Age discrimination in broking: Has ASIC gotten it wrong with over-50's?

by Amy Rosenfeld,Mackenzie McCarty28 May 2013

If your client is over the age of 50 and their main asset is a house, good luck finding them a loan that ASIC deems ‘suitable’, says broker Graham Couper-Smith, co-author of Pay Off Your Mortgage Fast.

“If you are 25, nothing is stopping you from taking two-three years off and travelling around the world and not earning anything… You get your affairs in order before you do it and that’s your choice and you sell the house before you go if you have to. Why is it,” he asks, “that if you’re over 50 that becomes ASIC’s decision?”

Couper-Smith says it’s an issue he faces with clients on a regular basis and that he believes many other brokers will relate.

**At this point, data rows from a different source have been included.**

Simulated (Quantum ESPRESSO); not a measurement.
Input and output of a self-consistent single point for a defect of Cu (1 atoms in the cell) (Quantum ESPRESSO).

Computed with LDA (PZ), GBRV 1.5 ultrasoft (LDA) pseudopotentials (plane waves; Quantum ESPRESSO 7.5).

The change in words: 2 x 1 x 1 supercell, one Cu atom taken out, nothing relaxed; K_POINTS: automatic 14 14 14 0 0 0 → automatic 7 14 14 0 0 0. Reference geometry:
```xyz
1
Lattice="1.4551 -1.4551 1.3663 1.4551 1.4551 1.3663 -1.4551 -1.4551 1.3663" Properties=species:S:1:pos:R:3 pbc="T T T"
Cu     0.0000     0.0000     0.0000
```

“I had a couple come in where the bank had done the wrong thing. They were both retired and they wanted to buy a block of land and build a house. So they put all of their assets into that and they bought this block of land. But the people who had financed the block of land didn’t tell them that they can’t finance the house because of their age. So they’ve got a caravan parked on that land now. It’s just not fair.”

While he says he understands that it’s ASIC’s role to ensure that brokers aren’t offering clients unsuitable loans, Couper-Smith believes the current legislation is too general.

“What they’re trying to do is make sure that brokers don’t lend money to people that can’t afford it and that’s great, I’m all good with that, but unfortunately they’ve thrown out some babies with this bathwater.”

However, an ASIC spokesperson says Couper-Smith’s allegations are unfounded and that it doesn’t have power to set rules about age limits or any other aspect of responsible lending.

“ASIC's role is to implement the law established by the Parliament in the National Consumer Credit Protection Act.  The law does not contain any assumptions or automatic thresholds about older borrowers.”

“Far from promoting the idea that the law excludes lending to older borrowers, ASIC has been actively working to ensure lenders don't adopt an unreasonably restrictive interpretation of what responsible lending laws require in relation to older borrowers.”

In short, says the regulator:

  • The law prohibits providing or suggesting loans that a borrower cannot afford to repay or could not repay without undue hardship;
  • The law presumes that if in order to repay you will have to sell your place of residence that is undue hardship, however that is a rebuttable presumption;
  • If, even though they won't have the income to continue to pay the loan in the future, e.g. due to retirement, there may be other acceptable ways to repay it, e.g. through using Superannuation pay-out monies or by selling the home and downsizing, (these are the examples given in the Regulatory Guide but they are only examples and there could be other means). If to repay the home loan, the borrower will have to sell up and downsize, it is important that the borrower know and understand that at the time they are taking the loan out.

But Couper-Smith believes age discrimination exists.

 “There’s not enough people talking about it; people are talking about age discrimination and I think this is the monster in the kitchen, but no one is talking about it. Nobody wants ASIC to be unhappy with them…I’ve been lending money for 20 years to people who were over 50 and 99% of the time there were no issues whatsoever. People take responsibility for their own actions and now ASIC wants to tell them what to do.”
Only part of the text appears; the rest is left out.